NORTH KINGSTOWN, R.I. — In December 2001, the 143rd Airlift Wing of the Rhode Island Air National Guard became the first wing to receive the then new C-130J-30, the stretch version of the C-130J transport plane.
Now, almost 20 years later, the Rhode Warriors have received another first with the addition of a new, state of the art simulator designed to test and prepare pilots and load masters for any conditions, environments or errors at any airfield in the world.
“(This) is a state of the art, brand new, and only one of its kind in the world C-130J reconfigurable flight simulator,” Col. Adam Wiggins, Wing Commander of the 143rd, said. “It’s got glass eight foot mirrors and high definition projectors which we can reconfigure between the C-130J and H-130J (the search and rescue version of the C-130J).”
The state of the art simulator, which first arrived at Quonset Point last July before undergoing a 10-month installation process, will allow pilots and load masters from the wing as well as other Air National Guard units and units from international allies to train in operating the aircraft through a complete replica of the cockpit, which with the addition of high definition projectors and reactive motions gives the feeling of actually flying in a C-130J or H-130J without sending a crew up in an actual aircraft, with the added benefit of being able to adjust conditions and the environment around it and create threats or errors for the training crew to resolve.
“Our pilots are able to train in this annually for their refresher efficiency training to enhance their ability to operate when they encounter any type of emergency or any type of weather or threat,” Wiggins said.
Wiggins said while the simulator is currently configured to represent Quonset Point and the surrounding area of South County and Narragansett Bay, it is easily able to be adjusted to practically any airfield and location in the world, allowing pilots and load masters the opportunity to practice landing the aircraft and familiarizing themselves to the local terrain before even embarking on their assignment.

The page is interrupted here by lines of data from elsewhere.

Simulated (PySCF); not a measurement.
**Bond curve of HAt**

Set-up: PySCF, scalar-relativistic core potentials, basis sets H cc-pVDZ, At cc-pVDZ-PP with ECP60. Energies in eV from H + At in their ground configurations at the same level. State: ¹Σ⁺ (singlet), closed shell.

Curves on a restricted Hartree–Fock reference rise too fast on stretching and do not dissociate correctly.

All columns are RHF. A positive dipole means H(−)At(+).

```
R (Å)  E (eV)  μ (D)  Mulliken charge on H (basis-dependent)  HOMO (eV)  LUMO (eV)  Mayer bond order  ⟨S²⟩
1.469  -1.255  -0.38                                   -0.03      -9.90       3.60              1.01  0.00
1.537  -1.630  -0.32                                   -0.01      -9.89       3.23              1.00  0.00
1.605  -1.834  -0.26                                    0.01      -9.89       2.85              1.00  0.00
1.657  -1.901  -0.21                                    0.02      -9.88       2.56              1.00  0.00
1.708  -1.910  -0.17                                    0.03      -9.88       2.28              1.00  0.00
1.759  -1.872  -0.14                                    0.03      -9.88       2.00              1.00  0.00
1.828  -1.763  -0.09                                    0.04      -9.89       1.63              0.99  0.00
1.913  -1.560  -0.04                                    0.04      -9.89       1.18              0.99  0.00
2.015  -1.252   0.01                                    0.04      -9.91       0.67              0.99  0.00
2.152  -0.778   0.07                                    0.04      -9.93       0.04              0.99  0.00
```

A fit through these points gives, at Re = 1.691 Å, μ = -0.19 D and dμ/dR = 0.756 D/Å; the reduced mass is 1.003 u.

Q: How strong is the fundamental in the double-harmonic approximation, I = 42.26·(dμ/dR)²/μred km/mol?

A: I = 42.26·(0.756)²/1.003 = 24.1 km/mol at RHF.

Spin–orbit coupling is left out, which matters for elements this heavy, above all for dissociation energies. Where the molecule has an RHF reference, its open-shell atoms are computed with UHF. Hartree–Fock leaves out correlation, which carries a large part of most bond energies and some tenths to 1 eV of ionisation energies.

“The database can be set to represent virtually any airfield across the world for terrain features and approaches and any other threats that would be concerned with operating in and out of an airfield for humanitarian assistance, disaster relief or combat operations,” Wiggins said. “What it offers is really the opportunity to train exactly in the conditions and environment that they would see when operating out of the exact same airfield anywhere around the world and having that kind of experience ahead of time is obviously going to put them in a position to optimize success and we call it first pass success optimization, so they can encounter as much the first time being exposed to that in a safe environment and be able to react to changes quickly and being able to provide very complex training scenarios will help them to perform in a volatile, unpredictable environment that you encounter in the real world.”
In particular, it’s that offering of varied conditions and locations that make the simulator so vital according to Wiggins.
“To make sure pilots maintain optimum proficiency and also be able to operate the aircraft safely in any condition or environment, we can put them through virtually any possible scenario you can envision, incorporating both the terrain, in particular the characteristics of where they’re operating out of, as well as the weather and impact it from being beautiful clear sunny days to the worst crosswinds, 35 knots on a wet, icy runway in the middle of Afghanistan,” Wiggins said.
While the simulator is currently being used just to train members of the 143rd, Wiggins said there are plans to soon train other wings from around the country and from such international partners as the Indian Air Force.
“We’re going to be training with initially mostly guard units from here as well as potentially California, but mainly New York, West Virginia, Kentucky and Texas and potential for Georgia and down the road we expect to be able to train with our international partners and many of the nations that we’ve worked with in the past to get their pilots and load masters up to speed on the skills and proficiency to operate the C-130J,” Wiggins said, noting California will eventually receive its own version of the simulator as the main west coast base for the C-130J-30.
Overall, Wiggins said he’s most excited for the potential it brings for his airmen.
“We’re really fortunate and honored to have this capability here in Rhode Island,” Wiggins said. “We’re known in Rhode Island as the 143rd Airlift Wing and we are known for being the first in a lot of ways with operating C-130Js. We were the first to operate the C-130J stretch version and the first operated in combat, so we’re really excited to be the first to have a simulator of this capability right here in Quonset Point. We’re very excited about the capability and what it brings to us and what it offers our air crews for efficiency, for capability and for opportunities to train others across the Air National Guard and our partners around the world.”
Members of the media were able to get a sneak peak of the simulator last Thursday, while a ribbon cutting ceremony with members of the state delegation and some local representatives was held at the base Friday.